Why an Airline Pilot Would Make a Good Developer

Submitted by Daniel Henry on 12/11/2013 - 01:00:pm

Commercial pilots are required to follow strict checklists for every task: take-off, landing, altitude change, trajectory change, air pressure change, etc. Websites, while not usually life critical, are equally as complex as most airplanes. With all the moving parts of a website, such as the database, server hosting configuration and the actual site itself, it is important to have a system in place where everything is tested and reviewed for functionality.

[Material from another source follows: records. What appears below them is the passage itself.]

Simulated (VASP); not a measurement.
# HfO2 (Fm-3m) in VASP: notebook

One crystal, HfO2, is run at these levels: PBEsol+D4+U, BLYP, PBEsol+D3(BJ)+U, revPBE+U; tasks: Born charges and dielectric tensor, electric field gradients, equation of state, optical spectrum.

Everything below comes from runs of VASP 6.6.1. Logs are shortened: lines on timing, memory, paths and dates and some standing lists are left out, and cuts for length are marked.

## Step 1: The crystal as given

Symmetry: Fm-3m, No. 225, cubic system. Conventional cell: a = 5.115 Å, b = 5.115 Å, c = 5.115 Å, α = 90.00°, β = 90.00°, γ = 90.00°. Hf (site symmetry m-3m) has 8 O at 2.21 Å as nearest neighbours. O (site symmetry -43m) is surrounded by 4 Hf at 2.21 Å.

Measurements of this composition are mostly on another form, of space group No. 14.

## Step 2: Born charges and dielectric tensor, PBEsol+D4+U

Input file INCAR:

Carefully Document Your Process

Sites are complex and should have checklists for any feature install or change. This makes sure your site has the best chance of running at peak performance. Checklists mean developers are taking the time to build a quality site. We have three general types of checklists:

For each project:

  • Initial Deploy
  • Style Change
  • Feature change
  • Feature addition
  • Module Update
  • Hot-Fix
  • Server Migration
  • Server Upgrade

These checks make sure major pieces of the system are working properly before a site is deployed or changes are finalized. These items check important features, some of which are listed below:

  • Unit testing
  • System testing
  • Browser compatibility testing
  • Manual database backups before deploy
  • File system backup before deploy
  • Server snapshots before deploy
  • Security and Permissions check
  • Cache settings for new features and cache refresh for changes
  • Post deploy verification

These are the general checks in place for each project. Some projects are more complicated than others and each one is different because every client has different business goals. Some different checks we use for a specific client are listed below:

  • Mobile site testing
  • Workflow testing
  • Sandbox and live store checkout testing
  • Solr and search integration
  • Varnish and failover tests
  • File download testing

Every person's risk threshold is a little different. While some checks are highly recommended, such as security and unit testing, others are at your discretion based on budget and target audience needs, like testing for a specific internet browser or mobile device.

Good processes in a cockpit save lives and money. Good practices when building a website maintain uptime and ultimately increase user traffic.

Summary

We understand the complexity of building a website, especially with Drupal. Many parts are involved in choreographing the entire system. It is important to have checks in place so each part works properly. We have honed our processes and checklists because websites can become complicated and the potential to fail is high if the right precautions are not in place.